9 Urstoff January 26, 2015 at 5:43 pm

Haha, excellent

10 dearieme January 26, 2015 at 3:46 pm

“1. Why has this battery lasted for 175 years?” Oxford is the home of lost causes.

11 Merijn Knibbe January 26, 2015 at 6:43 pm

#4: the question about lower export prices is difficult to answer as one needs very detailed PPP comparisons of products. The GDP price level of Greece however declined with 10% compared with the EA level in about 2,5 years.

Despite this, exports are not really increasing (though there is a limited uptick during the last three months). Whcih, considering the lack of aggregate demand in a main customer like Italy, is not surprising.

12 mulp January 27, 2015 at 3:17 am

How do you export meal service or bed turn down and towel service?

And why would you travel to Greece if everything unique about Greece is closed on orders of austerity.

13 JWatts January 27, 2015 at 11:44 am

“And why would you travel to Greece if everything unique about Greece is closed on orders of austerity.”

This seems like a weird statement. My guess is that places that are “closed”, are closed because the Greeks don’t have the money to open them. “Orders of austerity” seems a surprising turn of phrase to capture the concept of “out of money”.

14 Scott Gustafson January 28, 2015 at 10:35 am

How do you export meal service or bed turn down and towel service?

The same way you export a round of golf or a spring training baseball game – you get someone from somewhere else to consume the service, leave you their money and then go home.

15 ChrisA January 26, 2015 at 7:48 pm

On 5, Peter Boettke says:
“Economic policy determines the wealth and poverty of nations. I have a simple formula: Ideas → Institutions → Outcomes. Bad ideas result in bad institutions with bad outcomes. Socialist ideas → Socialist institutions that provide perverse incentives and distort information → Bad outcomes in terms of economic growth and development and political tyranny. The fundamental cause of a nation’s economic fate is not to be found in geography, or resource abundance, but in the ideas and institutions that define that system.”
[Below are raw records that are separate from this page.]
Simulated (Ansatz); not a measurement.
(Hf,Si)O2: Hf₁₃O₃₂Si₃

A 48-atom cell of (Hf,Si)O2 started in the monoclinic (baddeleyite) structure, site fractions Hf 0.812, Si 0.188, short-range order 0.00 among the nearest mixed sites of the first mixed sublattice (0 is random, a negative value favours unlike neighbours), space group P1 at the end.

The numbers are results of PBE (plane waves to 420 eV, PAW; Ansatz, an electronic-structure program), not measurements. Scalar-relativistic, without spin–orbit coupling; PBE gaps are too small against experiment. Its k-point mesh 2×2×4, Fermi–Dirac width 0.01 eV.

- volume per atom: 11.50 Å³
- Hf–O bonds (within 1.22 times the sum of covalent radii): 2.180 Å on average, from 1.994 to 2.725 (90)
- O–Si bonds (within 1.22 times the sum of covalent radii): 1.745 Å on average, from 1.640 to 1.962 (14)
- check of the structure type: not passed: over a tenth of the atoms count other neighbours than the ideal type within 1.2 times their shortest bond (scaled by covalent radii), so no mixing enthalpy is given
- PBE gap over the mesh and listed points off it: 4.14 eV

But surely good ideas and institutions are merely necessary and not sufficient for economic development. We can easily see where potentially rich countries, like China, have suffered through bad institutions which when changed have had a dramatic effect on the countries prosperity. But we can also see countries where institutions are fine but subsections of the population do much worse than other sections of the population. The lazy approach to this is to say it is racism, but some subsections do fine (like Indians for example) when you would think that they would be subject to the same sort of racism.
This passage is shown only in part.